Saint Nicholas’ controversial helper

The ‘Black Pete-debate’ rages again in the Netherlands. Opponents see him as an offensive caricature, while the majority of Dutch people see him as harmless and as an important part of Dutch culture. Which side is right? Univers editor Leanne Soff looks into the history of Black Pete and tries to find a solution.

Sinterklaas is coming to town, and so are his helpers. Every year they bring gifts, joy and sweets, but also something less festive: a discussion about racism and cultural adaptation.

Sinterklaas is actually not so different from the Americanified Santa Clause. He too delivers presents to children by climbing through chimneys, except that our Sinterklaas rides the roof on a white horse and comes a little earlier: Sinterklaas is traditionally celebrated on the evening of the fifth of December. Sinterklaas’ age is not something to be spoken of, but there is one general agreement: Sinterklaas is very, very old. One could hardly expect him to single-handedly deliver presents to every person in the entire country. Thankfully, Sinterklaas has a bunch of helpers. His young and healthy helps have no problem climbing up rooftops and going through chimneys to bring gifts and joy to everyone. They are cheerful and energetic with colorful clothing. Their gimmicky characters bring joy to many children. Yet there is one aspect of these helpers that causes a national discussion year after year: their black skin.

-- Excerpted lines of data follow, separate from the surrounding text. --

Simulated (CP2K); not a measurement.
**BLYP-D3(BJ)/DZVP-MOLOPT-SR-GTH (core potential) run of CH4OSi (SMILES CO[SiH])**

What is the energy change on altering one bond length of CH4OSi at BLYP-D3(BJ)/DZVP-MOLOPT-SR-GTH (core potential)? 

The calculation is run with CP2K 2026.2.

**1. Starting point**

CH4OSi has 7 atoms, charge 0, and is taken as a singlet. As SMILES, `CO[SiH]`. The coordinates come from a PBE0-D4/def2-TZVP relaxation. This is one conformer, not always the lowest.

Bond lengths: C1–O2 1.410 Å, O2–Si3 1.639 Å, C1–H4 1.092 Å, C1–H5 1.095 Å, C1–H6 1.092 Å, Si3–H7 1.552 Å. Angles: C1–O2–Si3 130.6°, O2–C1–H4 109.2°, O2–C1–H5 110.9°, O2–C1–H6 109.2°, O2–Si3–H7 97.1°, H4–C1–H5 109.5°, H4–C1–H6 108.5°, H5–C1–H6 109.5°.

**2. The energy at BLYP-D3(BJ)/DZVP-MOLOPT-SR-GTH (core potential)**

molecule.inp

This is not a discussion about children, it is a discussion about grownups and recognition

Though I can understand the debate now, I have to admit that, as a child, I never noticed anything weird about it. Let’s face it, there were stranger things going on than the black faces. For example, the fact that we didn’t have a chimney, but somehow the gifts still found their way into our home. Or the fact that when Sinterklaas came to visit my school, my mum was the one who drove him there. In our own car. And he happened to be wearing my dad’s shoes. I did not bat an eye. As long as I got presents and some sweets, I was willing to accept most anything. But then again, this is not a discussion about children, it is a discussion about grownups and recognition, and it has been going on for years now.


Many opponents of this helper that we call ‘Zwarte Piet’ (Black Pete) argue that the skin tone of Zwarte Piet implies a background of slavery and encourages discrimination and racism. Though many people nowadays don’t link Zwarte Piet directly to slavery, it is not so strange to think that the roots of this figure might be closely connected to slavery.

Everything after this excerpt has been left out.